A Mohit Suri film works through ugliness and pain, without sparing you either and then leaves you feeling purged somehow. Suri’s latest is his most emotionally intense work. You may not agree with the violence in the film that is primarily about a journey back to faith but you cannot wash the film off your memory either. Awarapan has come from a personal place because the pain steeped songs linger as do the tortured silences of  Emran Hashmi whose underrated talent gets played like a high strung guitar through the film.
On the eve of his film’s release a few months ago, the twenty something director spoke over a long-distance telephone line about his kind of cinema.
About the edginess in his films, he says, “You would not be talking to me if I was making bubbly, candy floss cinema. My films stand out because they are edgier than the films made by other directors of my age. It is not that I don’t like happy films. I loved Lage Raho Munnabhai and Rang De Basanti but I make films I  would enjoy watching.’’

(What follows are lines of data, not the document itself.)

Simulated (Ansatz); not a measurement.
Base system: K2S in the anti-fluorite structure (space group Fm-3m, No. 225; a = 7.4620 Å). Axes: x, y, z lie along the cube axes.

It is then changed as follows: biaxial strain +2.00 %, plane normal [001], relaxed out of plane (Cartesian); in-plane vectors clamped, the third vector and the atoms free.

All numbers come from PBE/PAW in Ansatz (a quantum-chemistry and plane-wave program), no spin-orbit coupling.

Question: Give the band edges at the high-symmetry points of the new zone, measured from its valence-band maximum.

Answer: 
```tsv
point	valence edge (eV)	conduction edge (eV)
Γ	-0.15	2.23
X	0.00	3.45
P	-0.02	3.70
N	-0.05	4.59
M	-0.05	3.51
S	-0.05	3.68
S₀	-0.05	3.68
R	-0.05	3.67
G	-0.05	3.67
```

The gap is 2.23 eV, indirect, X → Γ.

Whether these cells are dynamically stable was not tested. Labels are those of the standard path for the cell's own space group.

Suri stands out also because unlike a lot of products from Vishesh Films, his films are not slip-shod copies of foreign DVDs.
He loyally defends Mahesh Bhatt who was at one time accused of sleep walking through a dozen films on the floor despite giving Indian cinema  two of its most startlingly original works, Arth and Saraansh. Says Suri, “Mr Bhatt often says originality is all about hiding the source of your inspiration from everyone. When he was working on simultaneous films, that was the need of the hour, the prescribed path.  There are  time constraints under which people sometimes borrow ideas. I am lucky that I have the liberty and the time to work with ideas. And I don’t think Mahesh Bhatt does not have it in him anymore. I could not have asked anyone but him to write Woh Lamhe.’’
Does he think the industry is divided between producers who rule the  multiplexes with marketing blitz and those who struggle to get smaller films noticed? He responds, “I don’t believe in creating films with marketing gimmicks around big stars. I don’t mind if the money is spent on genuine films like Rang De Basanti and Munnabhai where stars have added to the film. I can’t imagine Munnabhai being played by anyone but Sanjay Dutt. But if an actor is being used only to package a film which is in turn being passed off as a serious film, I have a problem. At the end of the day, there is no division except between  popular films and unpopular films.’’
His take on cinema? “I believe in having a point of view. In starting with a quest, working through a conflict and ending with an answer. I want to take my audience from one plane of feeling to another. They should take something back with them. Whether it’s a scene, a message, a tune or the memory of having laughed, cried or being entertained. Also for me, communication with my actors is very important, star status notwithstanding. I should connect with them because without communication, an actor cannot deliver. I also know for sure that you cannot preach to an audience. You can’t  teach them anything and they may agree or disagree with what you say  but yes, you can let them discover something new through the journey  they take with you. Awarapan is about one such journey. I have always questioned the belief in God. The story of  a murderer who became Valmiki has always fascinated me. The idea that a protagonist has to face his past and learn from the consequences of his actions interests me.’’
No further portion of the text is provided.